I inherited a pair of these hurricane lamps. Each one is 16 inches tall and 12 inches wide. They are labeled HN Hooper. I don’t have shades for them.
I’m wondering if I can find shades for them, if they are safe to use and – if not – can they be electrified?
Congratulations! It looks as if you’ve inherited a pair of 2-light Argand lamps from the mid 19th century. These lamps were a huge improvement in interior lighting when they were patented in 1784. Thomas Jefferson was a huge fan and had several at Monticello.
Prior to this invention, options for interior lighting were limited to rush lights, tallow candles or beeswax candles, and oil lamps for wealthier homeowners. Tallow candles were made from animal fat: they gave poor and inconsistent light and smelled terrible. Beeswax candles produced cleaner and brighter light but were very expensive. Oil lamps were expensive and messy. Inefficient burning of the oil created sooty buildup on the glass chimneys, lessening the brightness of the lamp as an evening wore on.
Aime Argand was a Swiss chemist, physicist and inveterate tinkerer. After working with his brother developing an improved method for making brandy (and building a successful distillery), Argand combined his knowledge of physics and chemistry and invented a way to improve the basic oil lamp.
Argand developed a hollow cylindrical wick that allowed more oxygen to get to the flame creating a brighter light. He further increased the upward draft of oxygen by placing a chimney over the burner. Argand lamps burned fuel more efficiently, created less smoke, gave off vastly improved illumination and burned less oil.
Argand lamps used gravity rather than wicking to feed the flame. The central urn in your lamp would have been filled with thick, viscous oil that flowed down the arms to the burner. The downside of this central reserve was a top-heavy lamp prone to tipping over. Argand lamps were the height of lighting technology for half a century until lamps burning abundant and inexpensive kerosene replaced them.
Argand’s patent on the lamp was never respected and he never profited greatly on his invention. Companies on the continent, in England and in the US all made lamps using his technology. HN Hooper, a lightning manufacturer and retailer in Boston, was one of the biggest producers of Argand lamps in New England.
Is your lamp safe to use? To answer that you’d need to have someone familiar with the technology to thoroughly examine the reservoir and burners. You’d have to be comfortable with top-heavy lamps filled with oil burning flames.

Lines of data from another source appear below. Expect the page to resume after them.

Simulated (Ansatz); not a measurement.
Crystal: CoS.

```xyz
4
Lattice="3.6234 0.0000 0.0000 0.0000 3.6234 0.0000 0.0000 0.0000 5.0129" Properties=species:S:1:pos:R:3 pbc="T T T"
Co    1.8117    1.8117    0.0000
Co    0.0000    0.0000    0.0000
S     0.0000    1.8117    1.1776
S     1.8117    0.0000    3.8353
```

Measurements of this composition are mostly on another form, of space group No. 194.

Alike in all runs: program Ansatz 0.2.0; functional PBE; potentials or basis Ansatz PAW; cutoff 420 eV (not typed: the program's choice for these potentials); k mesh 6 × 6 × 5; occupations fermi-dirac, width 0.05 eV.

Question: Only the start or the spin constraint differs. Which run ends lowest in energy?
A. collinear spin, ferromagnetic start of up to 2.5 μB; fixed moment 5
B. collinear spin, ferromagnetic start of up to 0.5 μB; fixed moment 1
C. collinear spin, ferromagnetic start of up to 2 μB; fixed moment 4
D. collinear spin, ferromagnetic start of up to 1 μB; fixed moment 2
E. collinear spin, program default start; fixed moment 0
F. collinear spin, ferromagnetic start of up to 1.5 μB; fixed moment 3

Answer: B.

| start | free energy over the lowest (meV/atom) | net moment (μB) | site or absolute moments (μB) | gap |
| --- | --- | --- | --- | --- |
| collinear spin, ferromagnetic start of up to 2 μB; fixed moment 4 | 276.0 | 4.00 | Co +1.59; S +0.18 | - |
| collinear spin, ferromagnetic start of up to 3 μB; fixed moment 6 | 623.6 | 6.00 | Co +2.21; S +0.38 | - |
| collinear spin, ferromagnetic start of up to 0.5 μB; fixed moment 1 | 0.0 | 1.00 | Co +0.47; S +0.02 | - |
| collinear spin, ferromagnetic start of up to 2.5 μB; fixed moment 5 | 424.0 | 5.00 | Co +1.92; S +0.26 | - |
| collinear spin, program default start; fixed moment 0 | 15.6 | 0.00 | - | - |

You can certainly have them electrified, though doing so will horrify purists. In today’s market, a pair of electrified Argand lamps bring $400-700 at auction; a working and never messed with pair would sell closer to the $1000 range. If you love the idea of them perhaps you could offer to trade your pair with an electrified pair. A collector will be happy and you’ll have a pair of safe lamps.